The Palantir executive warned that AI could supercharge this process, making censorship nearly impossible to detect. “The Disc’s ability to bully and dictate terms is fading,” he said, “but as it collapses, we must be vigilant against new forms of censorship and resist the ever-present temptation to do unto them what they have done unto us.”

Mosley argued that, with the internet dismantling old power structures, traditional media and state-backed narratives have struggled to maintain control. As a result, the “tech that empowered the Disc also empowers the rebels,” he noted. Citing Elon Musk’s Department of Government Efficiency (DOGE), Mosley claimed that AI-led censorship could be fought against: “If DOGE has its way, the censors’ funding and political power will fade — in the US at least”.

The Palantir executive’s address comes just days after his colleague Alex Karp issued a similar warning to Left-wing and centrist parties across the West. Singling out the Democrats, Karp claimed that the party is “committing suicide” over its refusal to engage with “real-world concerns”. “It’s because we’re not allowed to admit the truth. We literally have to say that anything ever uttered by the opposition must be wrong, including fundamental things like national security and border control. This self-imposed blindness is leading to collapse.”

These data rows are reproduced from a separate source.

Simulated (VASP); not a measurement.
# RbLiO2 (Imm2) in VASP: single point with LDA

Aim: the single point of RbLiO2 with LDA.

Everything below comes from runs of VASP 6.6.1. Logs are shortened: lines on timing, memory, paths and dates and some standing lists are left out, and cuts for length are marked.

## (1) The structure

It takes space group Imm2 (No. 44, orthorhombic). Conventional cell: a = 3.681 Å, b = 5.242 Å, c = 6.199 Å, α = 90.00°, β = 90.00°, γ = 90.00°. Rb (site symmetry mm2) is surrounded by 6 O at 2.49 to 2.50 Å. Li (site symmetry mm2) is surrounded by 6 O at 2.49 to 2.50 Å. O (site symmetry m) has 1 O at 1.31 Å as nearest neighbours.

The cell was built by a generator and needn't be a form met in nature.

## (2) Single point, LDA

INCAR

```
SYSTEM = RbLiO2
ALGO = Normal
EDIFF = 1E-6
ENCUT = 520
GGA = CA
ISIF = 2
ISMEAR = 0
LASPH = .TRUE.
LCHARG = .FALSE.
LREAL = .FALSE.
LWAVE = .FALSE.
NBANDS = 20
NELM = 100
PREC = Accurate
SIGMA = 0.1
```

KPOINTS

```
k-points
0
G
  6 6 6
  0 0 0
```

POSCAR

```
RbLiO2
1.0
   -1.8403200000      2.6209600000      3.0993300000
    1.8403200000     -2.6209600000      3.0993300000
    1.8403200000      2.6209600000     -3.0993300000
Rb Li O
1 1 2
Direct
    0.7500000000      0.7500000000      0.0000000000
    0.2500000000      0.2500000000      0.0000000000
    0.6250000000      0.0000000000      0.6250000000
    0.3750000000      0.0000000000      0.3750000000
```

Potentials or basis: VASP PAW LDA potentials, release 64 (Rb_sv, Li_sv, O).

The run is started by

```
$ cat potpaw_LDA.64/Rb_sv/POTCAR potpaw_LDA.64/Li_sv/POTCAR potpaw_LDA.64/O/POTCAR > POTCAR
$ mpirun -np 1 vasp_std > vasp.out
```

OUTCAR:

Despite these warnings, Mosley expressed optimism that technology could also be harnessed for liberation. Just as the printing press once empowered the masses against entrenched elites, new AI models could be developed to protect free speech, ensure transparency, and prevent the monopolisation of information. He urged policymakers, technologists, and citizens to remain vigilant against the creeping tide of digital suppression.

“History tells us that one path could lead to anarchy, chaos, and violence,” he warned. “Persevere, and we may yet reach that paradise described by Milton centuries ago: ‘When complaints are freely heard, deeply considered and speedily reformed, then is the utmost bound of civil liberty attained.’”

Mosley added: “The door to that future is now open if we choose to enter.”